The First Hundred Brown Dwarfs Discovered by the Wide-field Infrared Survey Explorer (WISE) (1108.4677v1)

Abstract: We present ground-based spectroscopic verification of six Y dwarfs (see Cushing et al), eighty-nine T dwarfs, eight L dwarfs, and one M dwarf identified by the Wide-field Infrared Survey Explorer (WISE). Eighty of these are cold brown dwarfs with spectral types greater than or equal to T6, six of which have been announced earlier in Mainzer et al and Burgasser et al. We present color-color and color-type diagrams showing the locus of M, L, T, and Y dwarfs in WISE color space. Near-infrared classifications as late as early Y are presented and objects with peculiar spectra are discussed. After deriving an absolute WISE 4.6 um (W2) magnitude vs. spectral type relation, we estimate spectrophotometric distances to our discoveries. We also use available astrometric measurements to provide preliminary trigonometric parallaxes to four our discoveries, which have types of L9 pec (red), T8, T9, and Y0; all of these lie within 10 pc of the Sun. The Y0 dwarf, WISE 1541-2250, is the closest at 2.8 (+1.3,-0.6) pc; if this 2.8 pc value persists after continued monitoring, WISE 1541-2250 will become the seventh closest stellar system to the Sun. Another ten objects, with types between T6 and >Y0, have spectrophotometric distance estimates also placing them within 10 pc. The closest of these, the T6 dwarf WISE 1506+7027, is believed to fall at a distance of roughly 4.9 pc. WISE multi-epoch positions supplemented with positional info primarily from Spitzer/IRAC allow us to calculate proper motions and tangential velocities for roughly one half of the new discoveries. This work represents the first step by WISE to complete a full-sky, volume-limited census of late-T and Y dwarfs. Using early results from this census, we present preliminary, lower limits to the space density of these objects and discuss constraints on both the functional form of the mass function and the low-mass limit of star formation.
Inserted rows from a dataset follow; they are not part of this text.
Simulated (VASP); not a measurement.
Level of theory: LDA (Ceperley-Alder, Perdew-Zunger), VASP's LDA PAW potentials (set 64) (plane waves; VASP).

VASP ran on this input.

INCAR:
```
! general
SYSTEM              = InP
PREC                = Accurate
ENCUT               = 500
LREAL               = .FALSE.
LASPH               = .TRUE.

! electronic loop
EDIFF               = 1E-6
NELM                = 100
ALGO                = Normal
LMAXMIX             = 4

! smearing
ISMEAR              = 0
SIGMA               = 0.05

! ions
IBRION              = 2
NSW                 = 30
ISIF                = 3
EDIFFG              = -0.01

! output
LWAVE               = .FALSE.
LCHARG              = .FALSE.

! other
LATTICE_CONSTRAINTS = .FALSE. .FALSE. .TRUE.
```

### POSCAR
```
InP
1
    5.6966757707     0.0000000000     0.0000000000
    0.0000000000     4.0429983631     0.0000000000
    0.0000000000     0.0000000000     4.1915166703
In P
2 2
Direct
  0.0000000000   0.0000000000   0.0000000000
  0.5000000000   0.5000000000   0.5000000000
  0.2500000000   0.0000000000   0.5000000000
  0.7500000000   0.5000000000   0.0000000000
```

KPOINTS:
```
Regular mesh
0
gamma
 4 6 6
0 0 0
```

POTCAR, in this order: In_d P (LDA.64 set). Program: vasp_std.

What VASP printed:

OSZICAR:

• The paper confirms the identification and spectral classification of 100 brown dwarfs, including six Y dwarfs and eighty-nine T dwarfs, using ground-based spectroscopy.
• The research employs detailed color-color diagrams and near-infrared spectroscopy to refine spectral types and propose a new optical standard for T9 dwarfs.
• The study estimates spectrophotometric distances and analyzes space density, providing insights into star formation and the lower mass cutoff of the substellar mass function.

Overview of "The First Hundred Brown Dwarfs Discovered by the Wide-field Infrared Survey Explorer (WISE)"

The paper "The First Hundred Brown Dwarfs Discovered by the Wide-field Infrared Survey Explorer (WISE)" presents the spectral verification and photometric characteristics of brown dwarfs identified with data from the WISE mission. This document marks a significant cataloging effort of these sub-stellar objects, with a focus on establishing their physical and spectral properties.

Key Findings

• Discovery and Classification: The paper confirms the discovery of six Y dwarfs, eighty-nine T dwarfs, eight L dwarfs, and one M dwarf. These dwarfs were validated using ground-based spectroscopy. Importantly, the classification for objects ranging from $T0$ to $T9$ and extending to Y dwarfs showcases WISE's capability to identify very cold objects.
• Spectral and Photometric Analysis: The research provides extensive color-color and color-type diagrams that clearly position M, L, T, and Y dwarfs in the WISE color space. Near-infrared spectra for these discoveries aid in refining the classifications, even proposing a new optical standard for the T9 class.
• Distance Estimation and Galactic Distribution: Using a reliable absolute WISE magnitude versus spectral type relation, spectrophotometric distances were computed for all newly discovered objects. Preliminary trigonometric parallaxes are provided for four discoveries, indicating that several of these brown dwarfs are among the nearest known to the Sun.
• Implications on Space Density and Star Formation: The paper extends to examining the density and distribution of late-T and Y dwarfs, highlighting the significance of these findings in constraining the mass function's lower bounds and offering insights into star formation processes, suggesting a lower mass cutoff less than 10 Jupiter masses.

Implications and Future Directions

• Understanding Galactic Population: The extension to a full-sky, volume-limited brown dwarf census could refine our understanding of the spatial distribution and formation mechanisms of brown dwarfs across the galaxy.
• Contributions to Exoplanet Studies: Brown dwarfs serve as excellent proxies for studying planetary atmospheres, given their temperature similarity to giant exoplanets but without stellar contamination. Hence, the atmospheric model refinement through these observations could improve exoplanet characterizations.
• Infrared Astrophysics and Instrumentation: The WISE mission underscores the importance of infrared surveys for discovering cold, faint celestial bodies, prompting future missions to continue deep sky surveys at these wavelengths to reveal even cooler and fainter objects.

These findings represent a crucial step toward comprehensive mapping of the solar neighborhood's brown dwarfs, which potentially adjusts theoretical models in star and planet formation for subsequent studies.